As hundreds of thousands of Cambodians fled to Thailand, a massive international famine relief effort, sponsored by the UN, was launched. The international community wanted to inject aid across a land bridge at Poipet, while the new Phnom Penh government wanted all supplies to come through the capital via Kompong Som (Sihanoukville) or the Mekong River. Both sides had their reasons - the new government did not want aid to fall into the hands of its Khmer Rouge enemies, while the international community didn't believe the new government had the infrastructure to distribute the aid - and both were right.

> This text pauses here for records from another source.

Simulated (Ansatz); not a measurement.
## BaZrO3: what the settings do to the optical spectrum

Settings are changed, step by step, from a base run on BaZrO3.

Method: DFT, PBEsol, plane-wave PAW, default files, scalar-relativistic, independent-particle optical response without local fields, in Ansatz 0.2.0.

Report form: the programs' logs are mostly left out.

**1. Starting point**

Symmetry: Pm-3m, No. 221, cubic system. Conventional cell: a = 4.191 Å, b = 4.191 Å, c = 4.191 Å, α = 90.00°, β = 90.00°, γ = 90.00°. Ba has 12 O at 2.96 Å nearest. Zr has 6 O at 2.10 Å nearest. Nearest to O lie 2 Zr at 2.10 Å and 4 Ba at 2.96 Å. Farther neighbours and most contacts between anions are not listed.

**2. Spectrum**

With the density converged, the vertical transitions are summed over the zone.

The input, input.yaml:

Some agencies distributed aid the slow way through Phnom Penh, and others set up camps in Thailand. The camps became a magnet for half of Cambodia, as many Khmers still feared the return of the Khmer Rouge or were seeking a new life overseas. The Thai military bullied and blackmailed the international community into distributing all aid through their channels and used this as a cloak to rebuild the shattered Khmer Rouge forces as an effective resistance against the Vietnamese. Thailand demanded that, as a condition for allowing international food aid for Cambodia to pass through its territory, food had to be supplied to the Khmer Rouge forces encamped in the Thai border region as well. Along with weaponry supplied by China, this international assistance was essential in enabling the Khmer Rouge to rebuild its military strength. The Khmer Rouge regrouped with food and shelter from willing donors and managed to fight on for another 20 years.
In June 1982 Sihanouk agreed, under pressure from China, to head a military and political front opposed to the Phnom Penh government The Sihanouk-led resistance coalition brought together - on paper, at least - Funcinpec (the French acronym for the National United Front for an Independent, Neutral, Peaceful and Cooperative Cambodia), which comprised a royalist group loyal to Sihanouk; the Khmer People's National Liberation Front, a noncommunist grouping formed by former prime minister Son Sann; and the Khmer Rouge, officially known as the Party of Democratic Kampuchea and by far the most powerful of the three. The undisputed crimes of the Khmer Rouge were conveniently overlooked to ensure a compromise to suit the great powers.
During the mid-1980s the British government dispatched the Special Air Service (SAS) to a Malaysian jungle camp to train guerrilla fighters in land mine-laying techniques. Although officially assisting the smaller factions, it is certain the Khmer Rouge benefited from this experience. It then used these new-found skills to intimidate and terrorise the Cambodian people. As part of its campaign to harass and isolate Hanoi, the USA gave more than US$15 million a year in aid to the noncommunist factions of the Khmer Rouge-dominated coalition and helped the group retain its seat at the UN assembly in New York. Those responsible for the genocide were representing their victims on the international stage.
For much of the 1980s Cambodia remained closed to the Western world, save for the presence of some aid groups. Government policy was effectively under the control of the Vietnamese so Cambodia found itself very much in the Eastern-bloc camp. The economy was in tatters for much of this period, as Cambodia, like Vietnam, suffered from the effects of a US-sponsored embargo.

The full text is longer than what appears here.